The 'simpler', the weirder

Let us first consider this problem with a finite set $S$ instead of $\mathbb N$ , with n( $S$ )=n

WLOG, we take $f$ as a reference function.

Let $f=({(s_1,s'_1),(s_2,s'_2),....,(s_n,s'_n)})$ , with ${s_i}\in S$ and ${s'_i}$ is the unique image of ${s_i}$ under $f$ (since $f$ is invertible). Now, for $g$ to intersect $f$ at exactly $k$ points, any $k$ of the $({s_i,s'_i}$ ) pairs in $f$ should be same as in $g$ (which is also invertible).

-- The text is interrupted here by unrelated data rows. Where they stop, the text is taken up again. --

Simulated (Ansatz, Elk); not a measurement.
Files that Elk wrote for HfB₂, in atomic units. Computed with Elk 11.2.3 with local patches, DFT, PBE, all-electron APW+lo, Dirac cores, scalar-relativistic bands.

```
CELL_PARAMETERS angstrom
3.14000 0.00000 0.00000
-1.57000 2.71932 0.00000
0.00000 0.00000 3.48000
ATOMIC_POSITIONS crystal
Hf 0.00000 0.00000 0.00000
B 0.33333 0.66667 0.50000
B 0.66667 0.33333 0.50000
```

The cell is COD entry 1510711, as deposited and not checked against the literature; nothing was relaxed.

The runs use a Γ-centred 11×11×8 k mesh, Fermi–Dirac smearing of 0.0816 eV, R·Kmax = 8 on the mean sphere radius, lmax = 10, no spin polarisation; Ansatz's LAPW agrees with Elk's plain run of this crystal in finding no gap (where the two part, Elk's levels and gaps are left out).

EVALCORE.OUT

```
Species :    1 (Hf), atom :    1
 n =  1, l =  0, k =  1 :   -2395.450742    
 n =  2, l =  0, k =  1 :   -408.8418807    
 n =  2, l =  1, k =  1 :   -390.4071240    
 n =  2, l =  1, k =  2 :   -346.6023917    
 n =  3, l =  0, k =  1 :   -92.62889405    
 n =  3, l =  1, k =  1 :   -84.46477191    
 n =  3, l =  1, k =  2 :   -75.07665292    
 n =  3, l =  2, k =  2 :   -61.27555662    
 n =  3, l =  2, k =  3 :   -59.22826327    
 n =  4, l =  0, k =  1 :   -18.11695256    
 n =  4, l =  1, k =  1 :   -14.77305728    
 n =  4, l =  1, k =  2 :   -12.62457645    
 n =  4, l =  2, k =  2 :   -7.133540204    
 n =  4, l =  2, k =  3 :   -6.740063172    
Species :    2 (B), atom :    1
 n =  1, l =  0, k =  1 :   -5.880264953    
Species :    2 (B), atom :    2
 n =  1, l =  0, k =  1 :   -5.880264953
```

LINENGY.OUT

Number of ways of choosing these = $n\choose k$

Now, rest of the ( $n-k$ ) items need to be deranged, as none of the other pairs should match.

Derangement of $n-k$ items = $(n-k)!D(n-k)$ where $D(n-k)$ = $\sum_{r=0}^{n-k}\frac{(-1)^r}{r!}$

$\implies$ number of functions $g$ possible under given conditions = ${n\choose k} [(n-k)!D(n-k)]$

Total number of ways of forming $g = n!$

$\implies$ Probability $(P)$ of $g$ intersecting $f$ at $k$ points = $\frac{{n\choose k} (n-k)!D(n-k)}{n!} = \frac{D(n-k)}{k!}$

Now, replacing $S$ with $\mathbb N$ (for our case) and since $n(\mathbb N)→∞$ , $P→\frac{1}{k! e}$
(using Taylor series expansion $↣D(n-k) →\frac{1}{e}$ as $n→∞$ )

$\implies A (answer) = \sum_{i=0}^{k} P.$ Substituting $k=4$ and $P$ , $A = \frac{1}{e}(\frac{1}{0!}+\frac{1}{1!}+..+\frac{1}{4!}) = 0.9963401..$ $\implies \lfloor 10^5A\rfloor = \boxed{99634}$

Will refine any ambiguities soon :).